At Scarlett Harper, we specialize in South Florida Commercial Properties, providing unique insights into emerging market trends. While national sentiment around the office sector remains soft, recent polling by CoStar Market Analytics reveals a more optimistic picture in key Florida metros. This regional divergence provides a strategic edge for owners and investors operating in Miami, Fort Lauderdale, and Tampa, where office fundamentals remain notably stronger than broader market expectations suggest.
The national outlook on office remains muted. In CoStar’s Q2 2025 survey of nearly 500 commercial real estate professionals, only 10 percent of respondents described current office conditions as excellent, with another 20 percent labeling them good. Nearly half rated the sector as fair or poor. But when sentiment is broken down geographically, Florida markets tell a different story. About 70 percent of respondents in Tampa and nearly 60 percent in both Miami and Fort Lauderdale rated their local office conditions as good or excellent.

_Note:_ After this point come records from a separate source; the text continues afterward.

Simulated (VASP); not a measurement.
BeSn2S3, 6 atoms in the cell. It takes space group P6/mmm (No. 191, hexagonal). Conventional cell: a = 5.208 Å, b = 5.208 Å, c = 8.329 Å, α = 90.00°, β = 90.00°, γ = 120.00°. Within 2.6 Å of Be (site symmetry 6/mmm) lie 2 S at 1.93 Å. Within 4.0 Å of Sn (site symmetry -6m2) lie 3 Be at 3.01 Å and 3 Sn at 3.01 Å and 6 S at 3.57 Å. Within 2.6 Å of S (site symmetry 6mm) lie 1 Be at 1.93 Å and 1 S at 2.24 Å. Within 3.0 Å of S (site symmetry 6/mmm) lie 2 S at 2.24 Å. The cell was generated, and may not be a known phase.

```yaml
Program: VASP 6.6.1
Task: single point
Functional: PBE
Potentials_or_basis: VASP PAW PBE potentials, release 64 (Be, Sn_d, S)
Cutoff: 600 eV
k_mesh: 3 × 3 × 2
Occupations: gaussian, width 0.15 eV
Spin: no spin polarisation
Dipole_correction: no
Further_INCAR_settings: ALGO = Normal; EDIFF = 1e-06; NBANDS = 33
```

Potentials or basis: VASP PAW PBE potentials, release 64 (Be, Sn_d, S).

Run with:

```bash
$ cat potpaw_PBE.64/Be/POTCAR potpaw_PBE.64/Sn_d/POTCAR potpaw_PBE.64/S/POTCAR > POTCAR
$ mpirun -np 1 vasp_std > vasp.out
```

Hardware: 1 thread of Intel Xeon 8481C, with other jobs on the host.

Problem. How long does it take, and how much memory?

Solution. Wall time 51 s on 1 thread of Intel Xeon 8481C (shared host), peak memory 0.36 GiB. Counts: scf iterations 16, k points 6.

This optimism reflects real performance on the ground. While the national office vacancy rate has surpassed 14 percent, many Florida metros have maintained sub-10 percent vacancies, thanks to strong in-migration, sustained job creation, and limited new supply. This stability has insulated these markets from the larger pricing corrections seen in other regions and has allowed operators to maintain more favorable leasing conditions.
There is a clear bifurcation in the office market. Core assets in healthy economic nodes are continuing to attract interest, while legacy space in slower markets struggles to retain occupancy. The data suggests that Florida, in particular, is benefitting from this divide. Office users in finance, healthcare, and technology are still showing demand for modern, well-located space, and local market dynamics are supporting more optimistic underwriting than elsewhere in the country.
The CoStar survey also measured sentiment looking six months ahead. While general office sentiment remains cautious, about one-third of respondents expect some improvement across office, industrial, and retail. The multifamily sector saw the most optimism, with 36 percent anticipating much better conditions in the near term. Notably, while office was the most questioned sector today, it also had the fewest respondents expecting further deterioration, suggesting that current sentiment may have already reached a low point and could begin to recover.
For property owners and asset managers in Florida, the implication is clear. Regional resilience in office leasing, combined with lower relative vacancy, creates opportunities to reposition or stabilize assets ahead of broader sentiment recovery. As national capital remains cautious, Florida continues to attract tenant activity that supports consistent cash flow and long-term value appreciation.
This contrast in outlook also underscores the importance of local knowledge. Real estate performance is increasingly driven by metro-level fundamentals rather than national narratives. Owners who can identify and act on hyperlocal shifts in demand, tenant preferences, and leasing velocity are best positioned to outperform the broader market.
The current sentiment divide offers strategic clarity. While national headlines may signal ongoing uncertainty in the office sector, Florida markets are quietly leading a regional rebound. For investors and property owners focused on quality, location, and thoughtful asset strategy, this moment presents an opportunity to lean into strength while others remain on pause.